Arnedo is a first rate instrumentalist with an unbridled talent for expressing himself in an expansive way on instruments that require a sublime technique and an awesome degree of control. On saxophone and flute – which obviously require large volumes of air and breath control to play his long, loping lines and phrases – Arnedo negotiates complex musical notations with the delicate skill of a fencer. He is El Duende himself as he flits and twists through the melodies and harmonies magically and majestically. To reach this deepest level of the essence of “the song”, Arnedo must strip it of all frills and capture its purest tones and colors of its melodies and harmonies, and the rippling textures of its outer, more obvious rhythms and its inner, more secret ones that speak to the tablet of the heart. This he does, time and time again, by journeying through the universe of the music into the very core of its being – to unleash the spirit of its soul.

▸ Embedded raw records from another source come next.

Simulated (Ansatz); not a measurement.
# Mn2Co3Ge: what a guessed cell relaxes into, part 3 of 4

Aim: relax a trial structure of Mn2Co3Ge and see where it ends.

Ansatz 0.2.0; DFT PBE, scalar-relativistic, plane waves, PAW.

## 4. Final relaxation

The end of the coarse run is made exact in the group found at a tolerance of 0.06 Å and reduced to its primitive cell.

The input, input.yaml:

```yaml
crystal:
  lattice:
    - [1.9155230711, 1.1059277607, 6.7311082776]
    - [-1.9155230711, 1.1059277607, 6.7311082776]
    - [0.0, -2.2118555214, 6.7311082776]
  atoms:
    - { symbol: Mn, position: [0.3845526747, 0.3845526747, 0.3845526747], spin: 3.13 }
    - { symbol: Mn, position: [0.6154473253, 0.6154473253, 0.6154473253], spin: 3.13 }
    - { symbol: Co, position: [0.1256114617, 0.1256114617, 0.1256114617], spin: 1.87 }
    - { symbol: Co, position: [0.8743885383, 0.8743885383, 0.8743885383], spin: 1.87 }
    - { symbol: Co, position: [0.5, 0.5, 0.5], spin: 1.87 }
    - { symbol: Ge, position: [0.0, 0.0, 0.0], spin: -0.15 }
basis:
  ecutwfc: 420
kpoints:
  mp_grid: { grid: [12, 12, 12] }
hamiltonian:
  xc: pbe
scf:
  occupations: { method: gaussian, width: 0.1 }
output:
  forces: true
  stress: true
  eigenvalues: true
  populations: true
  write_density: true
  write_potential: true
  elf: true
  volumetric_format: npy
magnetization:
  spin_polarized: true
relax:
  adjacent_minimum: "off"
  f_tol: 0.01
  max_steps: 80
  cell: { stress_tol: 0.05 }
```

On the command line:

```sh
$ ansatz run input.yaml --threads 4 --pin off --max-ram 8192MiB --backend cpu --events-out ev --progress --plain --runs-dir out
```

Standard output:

This is his viaje and it takes many twists and turns. Visually in “The Drawing” and in a flowing, narrative on ” Blanqueño River” and its confraternal twin, “Variation”. The music is somber on “Slow Pasillo” and dark and elementally mournful on “Sad Allegory”. Throughout, the record inspires a myriad ideas and notions of a cultural tradition that is beautiful and full of human richness. The record also features a group of musicians who have a symbiotic relationship with the music on this record. Ben Monder is exquisitely sympathetic on guitar, almost drone-like in an ascetic, Indian way on “Variation” and “Suspense”. And, of course percussionist, Satoshi Takeshi is deeply mystical as he conjures primeval rhythms that propel Arnedo onward, inward and outward with the fierce power of a vortex. This is jazz at its best, when it is music that surprises, and is in a state of constant evolution from phrase to glorious phrase and from story to epic story.
Tracks Listing: Alegre; The Goblin (El Duende); Drawing (Dibujo); Blanqueño River (Rio Blanqueño); Salu; The Journey (El Viaje); Sad Allegory (Triste Alegoria – {piano}); Slow Pasillo (Pasillo Lento); Variation (Variacion del rio Blanqueño); Cumbia Cienaguera; Suspense (Suspendido); The Journey (El Viaje); Drawing (Dibujo).
Personnel:
Antonio Arnedo: saxophone, gaita, Wooden flute and piano; Ben Monder: guitar; Jairo Moreno: double bass (except on “El Viaje” and La Cumbia Cienaguera”); Satoshi Takeishi: percussion and “chonta” xylophone; Chris Dalhgren: double bass on “El Viaje” and “La Cumbia Cienaguera”; Bruce Saunders: tiple on “Pasillo Lento”.
Review written by: Raul da Gama
Note from the Editor: Originally released independently in 2001, and then re-released in 2005 by Adventure Music, “Colombia” is a rare gem that shouldn’t be overlooked.